Thursday, April 1, 2010

A LITTLE ABOUT THE MAN WHO STARTED IT ALL: MEET RUDOLF DIESEL

Here is some information about Rudolf Diesel from a news release from www.biodiesel.org:

No other engine inventor's name is as closely tied to his engine as Rudolf Diesel's is. But Diesel worked hard to make it that way. Diesel started his education in Paris and spent most of his time in the museum of arts and crafts. The outbreak of the Franco-Prussian War forced him to leave Paris and go to London. He later studied in Munich under the German chemist Carl Von Linde. He invented the refrigeration system used now in many electrical refrigerators. Diesel grew to become a very important engineer and inventor.

He attempted to find better ways to use steam as the working fluid in heat engines. His patents in 1892 and 1893 were not for the engine but for the cycle of an engine employing the compression-ignition technique. In this cycle there were four phases. He did not have one fully rolling until 1897.

Diesel attacked the problem of the compression-ignition engine not as a new concept but as a refinement of the gas engine invented by Nikolaus Otto in 1876. He spent the rest of his life introducing his invention to the world. He had many problems with manufacturing, licensing and financial stability.

On Sept. 29, 1913, Diesel vanished off the Harwich-Antwerp ferry crossing the channel to England and his body was never found. Since his death the diesel engine has been very helpful in manufacturing and transportation.

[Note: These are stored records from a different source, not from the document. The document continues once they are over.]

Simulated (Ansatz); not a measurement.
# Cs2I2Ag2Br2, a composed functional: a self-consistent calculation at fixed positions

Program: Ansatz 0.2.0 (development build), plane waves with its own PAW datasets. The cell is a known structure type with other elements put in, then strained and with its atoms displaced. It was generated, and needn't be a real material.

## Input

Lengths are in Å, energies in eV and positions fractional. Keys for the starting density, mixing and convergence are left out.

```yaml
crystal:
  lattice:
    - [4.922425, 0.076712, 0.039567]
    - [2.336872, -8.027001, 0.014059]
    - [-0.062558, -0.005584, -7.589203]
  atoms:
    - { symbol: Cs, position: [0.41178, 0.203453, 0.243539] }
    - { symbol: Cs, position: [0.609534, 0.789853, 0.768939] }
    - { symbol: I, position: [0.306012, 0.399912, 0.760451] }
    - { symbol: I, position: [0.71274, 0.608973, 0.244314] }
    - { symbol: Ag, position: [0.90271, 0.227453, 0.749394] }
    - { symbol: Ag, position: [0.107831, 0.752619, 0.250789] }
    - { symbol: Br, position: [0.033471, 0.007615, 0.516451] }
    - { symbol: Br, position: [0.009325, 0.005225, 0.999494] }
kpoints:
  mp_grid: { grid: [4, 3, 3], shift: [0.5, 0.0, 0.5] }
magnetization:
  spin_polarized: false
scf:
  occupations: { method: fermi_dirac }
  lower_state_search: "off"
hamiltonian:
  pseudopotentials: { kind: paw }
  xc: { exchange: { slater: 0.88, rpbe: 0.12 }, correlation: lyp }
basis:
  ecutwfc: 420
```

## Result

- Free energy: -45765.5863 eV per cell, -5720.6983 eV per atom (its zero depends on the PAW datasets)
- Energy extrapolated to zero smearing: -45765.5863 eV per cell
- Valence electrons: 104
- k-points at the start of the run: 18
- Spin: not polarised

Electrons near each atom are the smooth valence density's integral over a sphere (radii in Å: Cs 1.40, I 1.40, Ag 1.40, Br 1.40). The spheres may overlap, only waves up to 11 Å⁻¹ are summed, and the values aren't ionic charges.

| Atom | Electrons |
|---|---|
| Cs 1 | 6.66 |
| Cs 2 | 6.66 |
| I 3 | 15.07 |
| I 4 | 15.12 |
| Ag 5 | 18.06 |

He originally designed the diesel engine to run on peanut oil. Only later did petroleum become the standard. In a 1912 speech, Diesel said "the use of vegetable oils for engine fuels may seem insignificant today, but such oils may become, in the course of time, as important as petroleum and the coal tar products of the present time."

Diesel revised his original model and on Feb. 17, 1894, the new engine ran for more than a minute. It took nearly three years to produce a viable working model. The engine he produced had a mechanical efficiency of more than 75 percent where the steam engines of the time were operating on less than 10 percent.